One result of "Rule 6" were a series of Rule 6 Parties.
Some Context
Science fiction conventions could be the scene of wild behavior by fans, and some of this has been documented in various con reports and on Usenet.
Some of these incidents supposedly occurred at Baycon, including out-of-control alcohol use at parties, public fornication, and clothing with profanity written on it.
As a result, the management of The Red Lion Inn in San Jose, long-time site of Timecon as well as other science fiction conventions, decided to write up and distribute rules meant to keep fans from behavior they considered offensive, illegal, and/or dangerous. The hotel staff required a signed consent form from every convention-goer agreeing these rules.[1]
There were sixteen rules.
Some of the rules were harshly-phrased standard hotel behavior, such as #14: "Safety violations: Jumping or hopping from room balconies or any other serious safety violation will result in removal from hotel property and possible room eviction with NO REFUND.". Other rules were perceived as ridiculous attempts to force business-standard morals & behavior on a Fan crowd.
Rule #6, in particular, was widely mocked: "No physical contact other then holding hands, a quick hug or kiss will be tolerated. Any further actions will result in the subjects being asked to leave the property for the remaining time of the Con."
The Fannish Addendum
Fans being who they are created some additional rules, numbered #17-#30.
- 17. All pool animals must be leashed/muzzled or in carriers.
- 18. No throwing sex objects off balcony.
- 19. No obscene behavior with inflatable animals.
- 20. No levitation.
- 21. No more than 6 astral bodies in any room (except main lobby).
- 22. No new clothes allowed. All clothes must be _worn._ If shirt & shoes are thoroughly worn, pants are optional.
- 23. Any clothing (excluding optional pants) caught making pranfane gestures will be removed from its wearer and evicted. (Anyone able to define "pranfane" gets a cigar.)
- 24. Physical contact of any duration between humans and extraterrestrials is (of course) permitted, providing all parties are above the age of consent and are not in direct violation of the Prime Directive.
- 25. On second complaint regarding parties, perpetrators will be thrown to the Red Lions. (Assximing parties were able to continue party elsewhere after their room was evicted.)

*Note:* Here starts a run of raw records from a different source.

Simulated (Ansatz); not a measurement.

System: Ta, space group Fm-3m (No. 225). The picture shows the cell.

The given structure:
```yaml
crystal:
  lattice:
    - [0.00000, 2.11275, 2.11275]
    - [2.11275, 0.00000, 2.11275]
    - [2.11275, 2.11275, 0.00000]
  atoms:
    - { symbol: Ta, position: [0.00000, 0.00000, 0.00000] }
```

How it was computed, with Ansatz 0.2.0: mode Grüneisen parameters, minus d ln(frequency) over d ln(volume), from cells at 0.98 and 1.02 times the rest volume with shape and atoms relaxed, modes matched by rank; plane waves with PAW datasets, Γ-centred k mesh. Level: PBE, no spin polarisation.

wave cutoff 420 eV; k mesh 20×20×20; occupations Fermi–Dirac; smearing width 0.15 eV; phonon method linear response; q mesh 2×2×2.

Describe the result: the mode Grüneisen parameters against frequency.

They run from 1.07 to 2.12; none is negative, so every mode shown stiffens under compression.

- 26. Anyone attempting to sell the beds, television, or other furnishings from the guest rooms will be keelhauled. (Unless a suitable profit was made and funds shared with appropriate authorities!)
- 27. Jumping or hopping onto_ balconies from lower levels is strictly prohibited without Jumping or hopping license. (Jumping or hopping to conclusions is, of course, permitted.)
- 28. If outside police are needed to assist with (indoor) vandalism, our resident vandals will be sent to remedial vandalism classes at Hun & Visigoth Voc Ed Center.
- 29. Any persons whose minds are wandering in galaxies far, far away (except while sleeping in guest rooms) will have their fantasies rudely shattered by the Fannish Inquisition.
- 30. Didn't expect the Fannish Inquisition, did you??
Fan Comments
Well, the last Timecon is over; as usual, it was a disaster as a convention. The concom can't be accused of doing much ""wrong" exactly, but it was certainly one of the most boring sets of panels I've ever seen. However, there were major problems with the hotel.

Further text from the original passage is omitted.